Prison First Amendment fight goes to US Supreme Court

TALLAHASSEE, Fla. – Arguing that corrections officials should not receive “blind deference,” attorneys for a monthly magazine blocked from distribution to Florida prison inmates have taken a long-running First Amendment fight to the U.S. Supreme Court.

Prison Legal News filed a petition last week asking the Supreme Court to take up a challenge to Florida Department of Corrections decisions that have prevented inmates from receiving the publication since 2009. The 11th U.S. Circuit Court of Appeals in May sided with the department, which argues that advertisements in Prison Legal News pose security risks.

Attorneys for the publication argued in the petition that “censorship” by the department violates First Amendment rights to free speech and a free press.

“Publishers, reporters, and advertisers have a constitutionally protected interest in communicating with prisoners, and prisoners have a right to receive those communications,” the 45-page petition said. “These protections are all the more important when the publication at issue is uniquely designed to inform prisoners of their legal rights, and a prison’s decision to silence that speech is all the more suspect when it is applied in a blanket manner to the entire incarcerated population based on bare assertions of security concerns without supporting evidence.”

But the Department of Corrections has pointed to ads for such things as three-way calling services and pen-pal solicitation as security threats. For example, the department is concerned that three-way calling services could hamper its ability to determine the identities and locations of people that inmates are calling and could undermine approved lists of people that inmates can call, according to the May appeals-court ruling.
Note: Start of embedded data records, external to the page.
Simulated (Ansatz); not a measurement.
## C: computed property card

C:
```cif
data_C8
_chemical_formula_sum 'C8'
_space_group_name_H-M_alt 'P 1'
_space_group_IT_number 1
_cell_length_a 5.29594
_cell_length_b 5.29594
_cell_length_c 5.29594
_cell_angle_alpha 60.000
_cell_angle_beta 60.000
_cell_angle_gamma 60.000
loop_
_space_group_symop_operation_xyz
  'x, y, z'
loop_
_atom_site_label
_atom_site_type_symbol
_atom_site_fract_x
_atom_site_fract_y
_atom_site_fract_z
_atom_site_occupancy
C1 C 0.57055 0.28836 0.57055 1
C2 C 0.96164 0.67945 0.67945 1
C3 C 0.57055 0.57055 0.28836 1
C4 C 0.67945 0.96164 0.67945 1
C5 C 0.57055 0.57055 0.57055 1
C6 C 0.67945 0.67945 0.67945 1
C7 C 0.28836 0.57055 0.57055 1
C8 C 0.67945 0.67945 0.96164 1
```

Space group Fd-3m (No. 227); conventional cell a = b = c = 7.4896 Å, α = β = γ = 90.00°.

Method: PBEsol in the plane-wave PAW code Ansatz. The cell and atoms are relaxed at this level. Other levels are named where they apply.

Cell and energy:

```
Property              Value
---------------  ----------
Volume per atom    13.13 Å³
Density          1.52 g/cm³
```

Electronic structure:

The appeals court also pointed to Supreme Court decisions that it said require granting “substantial deference to the decisions of prison officials.”

“The Florida Department of Corrections has rules aimed at preventing fraud schemes and other criminal activity originating from behind bars, but inmates continually attempt to circumvent measures in place to enforce those rules,” the Atlanta-based appeals court said in its ruling. “The department, for its part, continually strives to limit sources of temptation and the means that inmates can use to commit crimes. One way it does that is by preventing inmates from receiving publications with prominent or prevalent advertisements for prohibited services, such as three-way calling and pen pal solicitation, that threaten other inmates and the public. In the department’s experience, those ads not only tempt inmates to violate the rules and commit crimes, but also enable them to do so.”

The Prison Legal News petition to the Supreme Court is the latest move in a dispute that has flared for about 15 years. The petition said Prison Legal News was distributed to Florida inmates from 1990 to 2003, when the Department of Corrections blocked it.

Prison Legal News filed a lawsuit, which led to the magazine again starting to be distributed in 2005. But the department reversed course and blocked the publication in 2009, resulting in more litigation. The U.S. Supreme Court receives thousands of petitions each year from across the country and agrees to hear only a fraction of the cases.

In arguing that the Supreme Court should take up the First Amendment case, however, attorneys for Prison Legal News said other states could “follow Florida’s lead” in blocking the magazine or other publications. Prison Legal News is allowed to be distributed to inmates in other states.

“Although the censorship of PLN (Prison Legal News) has been limited to Florida, the threat to First Amendment rights if the decision is left standing certainly does not end there,” the petition said. “The Eleventh Circuit’s decision provides both an invitation and a roadmap to silence PLN and any other publication that seeks to inform prisoners of their rights or to expose unlawful conduct by prison officials. There is little doubt that the ruling below will prompt other prison systems to follow Florida’s lead. Rather than let that trend blossom into further censorship, this (Supreme) Court should step in now to vindicate the First Amendment.”